Closed sapalli2989 closed 7 months ago
Hi @sapalli2989,
isn't the purpose of WITH to separate query parts, so there isn't any read operation directly following after update/delete?
My understanding of WITH is to pipe the result from previous query part to the next query part. In your case, MATCH (t2:T {id: i}) DELETE t2
will always be executed regardless of whether MATCH (t:T {id: 1}) DELETE t
deletes a t
or not.
So I think the query is equivalent to MATCH (t:T {id: 1}) DELETE t;
+ MATCH (t2:T {id: 2}) DELETE t2;
. On the other hand, if you have some cases like MATCH (t:T) DELETE t WITH t.id as ID MATCH (t2) WHERE t2.ID > ID DELETE t2
then the two query parts are indeed dependent and you cannot write them as two statements.
A corresponding query structure with multiple WITH and MERGE (instead of DELETE) can be found here (page bottom) for reference.
MERGE(y:age{name:"LessThanFifty"});//Create an Age group node
MERGE(o:age{name:"MoreThanFifty"});//Create an Age group node
MATCH(m:Movie{title:'A Few Good Men'}) //Match the few Good Men Movie
WITH m
MATCH (p1:Person)-[:ACTED_IN]->(m) WHERE p1.born <= 1972
MERGE(p1)-[:OF_AGE]->(o)
WITH m
MATCH (p2:Person)-[:ACTED_IN]->(m) WHERE p2.born > 1972
MERGE(p2)-[:OF_AGE]->(y)
In this example, the last two query parts are actually dependent because if MATCH (p1:Person)-[:ACTED_IN]->(m) WHERE p1.born <= 1972
finds no tuple, MATCH (p2:Person)-[:ACTED_IN]->(m) WHERE p2.born > 1972
will get zero input and thus not being executed.
Would be curious to hear, if this is this going to be supported.
The answer is yes. We didn't support read after update for simplicity because we SQL standard also doesn't allow read after update in one statement. So we thought this is not an important use case. Since now there is user demand, we certainly can implement this. Though different from bug-fix, this is a relatively big feature and we should take a few weeks to implement and test.
Let me know if you have further questions.
Hi @andyfengHKU,
On the other hand, if you have some cases like
MATCH (t:T) DELETE t WITH t.id as ID MATCH (t2) WHERE t2.ID > ID DELETE t2
then the two query parts are indeed dependent and you cannot write them as two statements.

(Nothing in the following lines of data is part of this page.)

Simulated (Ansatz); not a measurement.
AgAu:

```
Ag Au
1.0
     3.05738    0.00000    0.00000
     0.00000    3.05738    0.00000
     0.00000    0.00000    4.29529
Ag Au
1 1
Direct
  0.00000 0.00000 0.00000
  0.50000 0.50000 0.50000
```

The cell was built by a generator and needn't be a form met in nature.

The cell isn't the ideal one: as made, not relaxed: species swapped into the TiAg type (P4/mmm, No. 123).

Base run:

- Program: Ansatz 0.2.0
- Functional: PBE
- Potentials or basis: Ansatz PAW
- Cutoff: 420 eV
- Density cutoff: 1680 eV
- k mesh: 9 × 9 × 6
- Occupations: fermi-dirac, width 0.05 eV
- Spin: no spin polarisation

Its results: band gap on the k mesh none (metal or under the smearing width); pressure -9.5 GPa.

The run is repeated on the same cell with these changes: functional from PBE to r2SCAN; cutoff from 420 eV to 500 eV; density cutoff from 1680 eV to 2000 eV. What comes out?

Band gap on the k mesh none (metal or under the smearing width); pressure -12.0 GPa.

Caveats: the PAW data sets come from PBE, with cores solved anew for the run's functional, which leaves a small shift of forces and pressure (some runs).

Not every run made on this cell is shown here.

Yes, exactly. Your example and the one from Neo4j docs are better than mine, as they express those dependencies I have between query parts. The dependent pars are why I cannot easily split it up in multiple statements.
Let me give you an example, which tries to reflect my case a bit more:
Imagine a strict hierarchical relation named :AFTER
for nodes T
as part of a bigger graph. I think its actually helpful to have the model of a linked list of programming in mind here (but this list does not need to be strictly continuous). Now we want to select a specific node and move it AFTER
some target node. In addition affected parts need to be reconnected, so no "holes" are created.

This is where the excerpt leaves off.